Specific acts of exclusion from swimming pools — see: Valle v. Stengel, 3 Cir., 1949, 176 F.2d 697, and Lopez v. Seccombe, D.C.S.D.Cal. 1944, 71 F. Supp. 769.

School salary schedule discrimination — see: Morris v. Williams, 8 Cir., 1945, 149 F.2d 703, and Mills v. Board of Education of Anne Arundel County, D.C.D. Md. 1939, 30 F. Supp. 245.

As heretofore noted, the defendants concede that this Court has jurisdiction. It is the duty of the Court, however, to first examine the question of jurisdiction. Dinneen v. Williams, 9 Cir., 1955, 219 F.2d 428, at page 430. There can be no doubt in view of the provisions of 28 U.S.C.A. § 1343(3) and the decision of the Ninth Circuit in Westminster School District v. Mendez, supra, that this Court has jurisdiction.

The matter is not put at rest, however, by the mere decision that the Court has jurisdiction.

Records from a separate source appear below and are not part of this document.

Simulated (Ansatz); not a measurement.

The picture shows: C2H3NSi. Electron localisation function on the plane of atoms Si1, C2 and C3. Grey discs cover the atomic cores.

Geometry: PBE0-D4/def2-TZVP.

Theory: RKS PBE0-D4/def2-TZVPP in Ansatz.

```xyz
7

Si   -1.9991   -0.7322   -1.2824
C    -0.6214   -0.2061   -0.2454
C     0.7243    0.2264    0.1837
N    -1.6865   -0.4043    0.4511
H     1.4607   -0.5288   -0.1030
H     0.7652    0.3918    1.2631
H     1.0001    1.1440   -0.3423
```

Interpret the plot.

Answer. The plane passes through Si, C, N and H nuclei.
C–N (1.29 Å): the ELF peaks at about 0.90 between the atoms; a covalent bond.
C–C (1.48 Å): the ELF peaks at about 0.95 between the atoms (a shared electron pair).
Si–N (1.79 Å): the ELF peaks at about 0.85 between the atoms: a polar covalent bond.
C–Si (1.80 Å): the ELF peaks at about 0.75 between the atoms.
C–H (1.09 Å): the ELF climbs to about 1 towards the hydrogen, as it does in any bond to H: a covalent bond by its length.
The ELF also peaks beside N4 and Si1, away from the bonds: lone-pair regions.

This is an equity case, and it is one of the primary principles of equity that the Court, while it has jurisdiction, may, in the exercise of sound judicial discretion, decline to exercise it. This is particularly so when the Federal courts are called upon to make a decision of constitutional questions. Pullman, Fieldcrest, Spector and Albertson cases, post. It has been too long settled and too often repeated by the Supreme Court for any doubt to remain that a cardinal principle guiding the decision of constitutional questions is that a decision will not be made on such a question in advance of the necessity for doing so. Charles River Bridge v. Proprietors of Warren Bridge, 11 Pet. 420, 9 L.Ed. 773; Rescue Army v. Municipal Court, 1947, 331 U.S. 549 et seq., 67 S.Ct. 1409, 91 L. Ed. 1666. A terse expression of the principle is found in Alma Motor Co. v. Timken-Detroit Axle Co., 1946, 329 U.S. 129, at page 136, 67 S.Ct. 231, at page 234, 91 L.Ed. 128, where the Court stated: "If two questions are raised, one of non-constitutional and the other of constitutional nature, and a decision of the non-constitutional question would make unnecessary a decision of the constitutional question, the former will be decided. This same rule should guide the lower courts as well as this one." (Emphasis supplied.)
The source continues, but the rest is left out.